The German-Austrian author, screenwriter, essayist, literary critic and lecturer Daniel Kehlmann will deliver the speech honouring Salman Rushdie, recipient of this year’s Peace Prize of the German Book Trade. The award ceremony will take place at 11 am on Sunday 22 October 2023 in the framework of the Frankfurt Book Fair. The event will be broadcast live on German television (ZDF) from the Church of St. Paul in Frankfurt.

Daniel Kehlmann was born in Munich in 1975 to director Michael Kehlmann and actress Dagmar Mettler. He grew up in Vienna and studied Philosophy and German at university there. Today, he lives with his family in Berlin and occasionally also in New York. He has been a friend of Salman Rushdie for many years.

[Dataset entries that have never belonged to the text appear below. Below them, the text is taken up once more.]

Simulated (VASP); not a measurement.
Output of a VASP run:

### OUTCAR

Kehlmann is one of the most important German-language writers of the present day, and with popular novels, plays and screenplays, has brought an extensive and much-discussed body of work into the world. Novels such as »Beerholms Vorstellung« (1997) and »Mahlers Zeit« (1999) made him popular in Germany; Kehlmann's international breakthrough came with the novel »Me and Kaminski« (2003). A sensational success was his novel about the history of science »Measuring the World«, published in 2005, which has been translated into more than 40 languages and, with six million copies sold worldwide, is one of the most successful books in post-war German literature. Kehlmann's other well-known novels include »Fame« (2009), »F. A novel« (2013), and »Tyll« (2017).

A special feature of Kehlmann's works, which are often historical adventure novels, is the fusion of reality and illusion. His writing is influenced by authors from the Anglo-American world, such as Salman Rushdie, Jonathan Franzen, Ian McEwan, Zadie Smith, and Vladimir Nabokov, as well as from Latin America, including Gabriel Garcia Marquez, Mario Vargas Llosa, and Jorge Luis Borges. Like some of these writers, Kehlmann as an author is often assigned to the style of Magical Realism - but since this term refers to the belief of indigenous Central American peoples in magic in everyday life, Kehlmann's style is also referred to as "fractured realism": as a refraction of European rationalism with Latin American imagination and fabulist joy.

His complex narrative arrangements reveal a delight in provocation, while his works deal with themes such as a critique of reason and the question of the narratability of history. Kehlmann's oeuvre is characterized by numerous references to well-known pre-texts and by a critical examination of post-war German literature as well as a postmodern play with signs that readers must decipher. His works contain intermedial references to other art forms such as painting or film, but also to the natural sciences, philosophy, theology, and German studies.

In addition to novels, Kehlmann is known for numerous plays, screenplays, reviews, essays and columns written for diverse media, including Die Zeit, Der Spiegel, The Guardian, Frankfurter Allgemeine Zeitung, Süddeutsche Zeitung, Literaturen and Volltext.

Among the awards Kehlmann has received for his work are the Candide Preis, the WELT-Literaturpreis, the Per Olov Enquist Prize, the Kleist Prize, the Thomas Mann Prize, the Friedrich Hölderlin Prize, the Frank Schirrmacher Prize, the Schubart-Literaturpreis and the Anton Wildgans Prize.

Kehlmann has held lectureships in poetics at Johannes Gutenberg University in Mainz, University of Applied Sciences Wiesbaden and Göttingen University as well as at Johann Wolfgang Goethe University in Frankfurt am Main in 2014. In 2010, he joined Jonathan Franzen and Adam Haslett for the Tübingen Poetics Lectureship. He has also been a guest professor in the German Department at New York University.

Kehlmann is a member of the Mainz Academy of Sciences and Literature, the Freie Akademie der Künste in Hamburg and the German Academy for Language and Literature. He is a founding member of PEN Berlin.